I was first exposed to Cyberpunk by Deus Ex, RoboCop, System Shock and Ridley Scott’s Alien.
Especially the latter two horror examples gave me an acute appreciation for the themes of Cyberpunk; that of vulnerable human beings making their way through a horrorscape of corporate technology gone awry. I mean, Cyberpunk 2077 seems fun and all, but there’s nothing like a good infusion of horror to make the ugly side of a genre press down on your throat like a boot of oppressive atmosphere and make you distinctly aware of its urging.
After playing Alien Isolation, I think I was looking for another tickle: Crawling through a derelict space station, abandoned by the corporations because of socioeconomic depression, stalked by androids, trying to slap together various bits of futuristic technology to make them work for you, and hunted by a chitinous, machine-like creature looking to drive itself into your body to subvert its normal function.

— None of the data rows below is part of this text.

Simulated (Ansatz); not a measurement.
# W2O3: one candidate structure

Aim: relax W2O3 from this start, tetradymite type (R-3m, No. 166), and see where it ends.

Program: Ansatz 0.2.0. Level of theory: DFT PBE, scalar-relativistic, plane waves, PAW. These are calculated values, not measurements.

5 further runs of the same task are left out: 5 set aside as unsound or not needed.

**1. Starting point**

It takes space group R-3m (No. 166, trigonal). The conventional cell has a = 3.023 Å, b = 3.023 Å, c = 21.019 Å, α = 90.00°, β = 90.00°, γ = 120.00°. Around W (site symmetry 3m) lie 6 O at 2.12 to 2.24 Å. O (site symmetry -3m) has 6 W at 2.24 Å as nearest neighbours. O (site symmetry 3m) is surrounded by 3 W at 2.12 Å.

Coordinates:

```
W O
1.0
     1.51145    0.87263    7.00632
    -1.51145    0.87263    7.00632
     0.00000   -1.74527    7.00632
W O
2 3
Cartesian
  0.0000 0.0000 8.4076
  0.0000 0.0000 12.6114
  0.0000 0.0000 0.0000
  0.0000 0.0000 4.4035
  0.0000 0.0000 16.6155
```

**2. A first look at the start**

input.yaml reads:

Same I guess with SHODAN from System Shock 2 being an AI dominatrix, making unwanted cybernetic alterations to your organic body and treating you like a gerbil with a circuit board implanted.
One of Cyberpunk 2077’s corporations offering you the Midnight Lady and Mr. Studd augments might make us snicker “why not?” - because the meaning of foreign tech intruding upon our human lives might have been lost on us past the 90s, in the Zeitgeist of iPhones and the potential humour of mechanical dick jokes.
It’s in the threat of Horror Cyberpunk raping you into becoming another entity’s incubator or plaything, that still makes me capable of going “Why, god why?” and invoking the feeling that we’ve really gone wrong somewhere.
As for Cyberpunk 2077? CDPR got me here. I like Cyberpunk, but not enough to follow every release. CDPR did that.